Since its start way back in ancient Egyptian times, where it was the cloth of choice for both pharaohs and peasants, to its strong presence in the Medieval era where it was used primarily for undergarments and tablecloths, linen has been a fabric of the people. It’s rare that such a fine textile would serve both the serfs and bourgeoisie; but linen’s your guy.
Made from flax and one of the oldest fibres in the world, linen takes a really long time to turn from seed to fabric because, well, nature. Cheaper linen had a raw finish while more expensive linen went through a longer treatment process and had a nicer hand feel. This is how everyone from the help to the ruling class managed to nab a piece of this go-to fabric.

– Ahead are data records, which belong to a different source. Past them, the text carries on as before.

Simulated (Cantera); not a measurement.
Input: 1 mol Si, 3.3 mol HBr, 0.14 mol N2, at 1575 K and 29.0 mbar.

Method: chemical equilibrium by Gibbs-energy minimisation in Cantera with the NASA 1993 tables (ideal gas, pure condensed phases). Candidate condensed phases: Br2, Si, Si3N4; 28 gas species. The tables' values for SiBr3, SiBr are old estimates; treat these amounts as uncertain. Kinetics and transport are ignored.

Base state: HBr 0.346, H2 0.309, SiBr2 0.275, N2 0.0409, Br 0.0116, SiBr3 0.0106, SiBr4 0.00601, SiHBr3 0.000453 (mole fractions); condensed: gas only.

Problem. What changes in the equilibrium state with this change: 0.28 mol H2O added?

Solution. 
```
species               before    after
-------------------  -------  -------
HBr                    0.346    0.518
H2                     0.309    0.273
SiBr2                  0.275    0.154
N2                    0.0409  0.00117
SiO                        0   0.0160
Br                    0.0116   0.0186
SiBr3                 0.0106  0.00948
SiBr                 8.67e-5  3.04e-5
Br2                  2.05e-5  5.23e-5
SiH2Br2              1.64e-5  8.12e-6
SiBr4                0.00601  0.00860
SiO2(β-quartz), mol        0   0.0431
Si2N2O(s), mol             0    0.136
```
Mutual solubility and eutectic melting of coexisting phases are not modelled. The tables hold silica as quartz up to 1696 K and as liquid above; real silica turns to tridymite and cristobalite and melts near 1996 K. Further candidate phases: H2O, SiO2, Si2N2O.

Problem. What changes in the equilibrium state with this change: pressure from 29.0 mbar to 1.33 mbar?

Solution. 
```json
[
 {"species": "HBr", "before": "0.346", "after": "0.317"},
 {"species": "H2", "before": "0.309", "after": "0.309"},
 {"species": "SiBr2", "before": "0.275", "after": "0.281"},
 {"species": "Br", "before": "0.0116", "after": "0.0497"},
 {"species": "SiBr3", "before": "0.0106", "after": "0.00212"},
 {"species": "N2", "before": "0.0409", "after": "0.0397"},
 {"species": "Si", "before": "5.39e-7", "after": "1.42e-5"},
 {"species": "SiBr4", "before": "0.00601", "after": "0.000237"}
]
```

Today, linen still takes a long time to make, and if there’s one thing we’ve learned about time, it’s that it comes at a price. Flax is an annual plant, so it’s only around for one growing season and takes about 100 days to become ripe for harvesting. Stocks are cut and dried before the fibres are removed from the stem and combed into a fine fibre. The fibres are then spun and ready for weaving. Linen’s hard to weave because the fibre is stiff and prone to breaking during the weaving process. This breakage, on top of the time it takes to already grow, harvest, and treat flax, is what makes it more expensive than other fabrics.
For our Irish linen, we work with Baird McNutt, a factory with over 100 years of industry experience. They’re one of the few mills that still use traditional methods to make linen – we’re suckers for some old school. They produce some of the world’s finest linen today, and because we work directly with them, it means that we can get you world class, top notch linen for our 2- 3 times markup instead of the 6-8 times markup that traditional retailers are using.
This means we can make the best possible linen and get it to you for the lowest possible price – it’s kind of our thing.